Pravda, David Hare’s warning about the death of Fleet Street and the coming of Murdoch, is now 30 years old. While some at least of what Hare predicted has not come true the play retains its bite.
The Tower Theatre Company’s new production delivers some good moments but overall is less successful than it could have been. The production lacks pace at times and, while the simple set is effective – a stage covered with newspaper print as a metaphor for how LeRoux and his real-life counterparts walked all over the traditional press – there is much that could and should be improved. Scene changes that should take place behind brief tableaux of “press” activity instead take place in front of the audience. There are telephone-related malfunctions on stage, which generally cannot be helped, but several curtain-related ones in the wings, which simply shouldn’t happen and suggest the stage manager should tighten discipline.

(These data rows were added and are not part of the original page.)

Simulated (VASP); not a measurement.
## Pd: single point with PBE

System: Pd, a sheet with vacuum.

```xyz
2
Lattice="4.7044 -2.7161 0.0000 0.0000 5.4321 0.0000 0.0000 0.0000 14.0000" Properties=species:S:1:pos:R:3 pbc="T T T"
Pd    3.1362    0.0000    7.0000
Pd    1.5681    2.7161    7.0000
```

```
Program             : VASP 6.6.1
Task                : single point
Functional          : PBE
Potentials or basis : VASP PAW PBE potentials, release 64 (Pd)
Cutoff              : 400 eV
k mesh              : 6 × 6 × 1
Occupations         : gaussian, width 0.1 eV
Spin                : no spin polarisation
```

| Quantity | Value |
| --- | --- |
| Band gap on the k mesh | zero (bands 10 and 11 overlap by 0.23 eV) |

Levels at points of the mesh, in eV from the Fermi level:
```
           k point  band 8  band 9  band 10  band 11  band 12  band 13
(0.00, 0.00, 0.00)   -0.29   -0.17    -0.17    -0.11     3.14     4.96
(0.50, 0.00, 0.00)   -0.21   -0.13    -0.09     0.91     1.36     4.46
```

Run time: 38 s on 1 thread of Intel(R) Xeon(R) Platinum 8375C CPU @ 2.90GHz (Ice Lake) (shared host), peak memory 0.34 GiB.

On the positive, the cavernous space of the Bridewell is used well for the multiple scene changes and the lighting and sound are effective. As Lambert Le Roux, a reptilian newspaper magnate, Max Fisher is properly menacing but his accent, while rightly and successfully played for comedic effect, is at times impenetrable, no more so than in the final word of the play. As Le Roux’s protégé, Oliver Ferriman conveys well the moral dilemmas that come with dining with the devil but, as his wife, Hannah West has little to do in a part that feels very underwritten. Ciara Robley is outstanding as the wife of Le Roux as is Nigel Campbell, playing an editor who falls foul of Le Roux’s machinations.
Among the wider ensemble too, there are other very good performances – Bill Boyd as the Bishop of Putney and Madeline Gordon, who demonstrates excellent comic timing as a bemused journalist and a drunk princess, while Michael Mayne is thoroughly convincing in various roles and David Hankinson plays a corrupt MP as if he was born to it. However, there are weaknesses too with some of the cast seemingly unsure how far over the top they should go and others whose acting falls short of the Tower’s normally high standards.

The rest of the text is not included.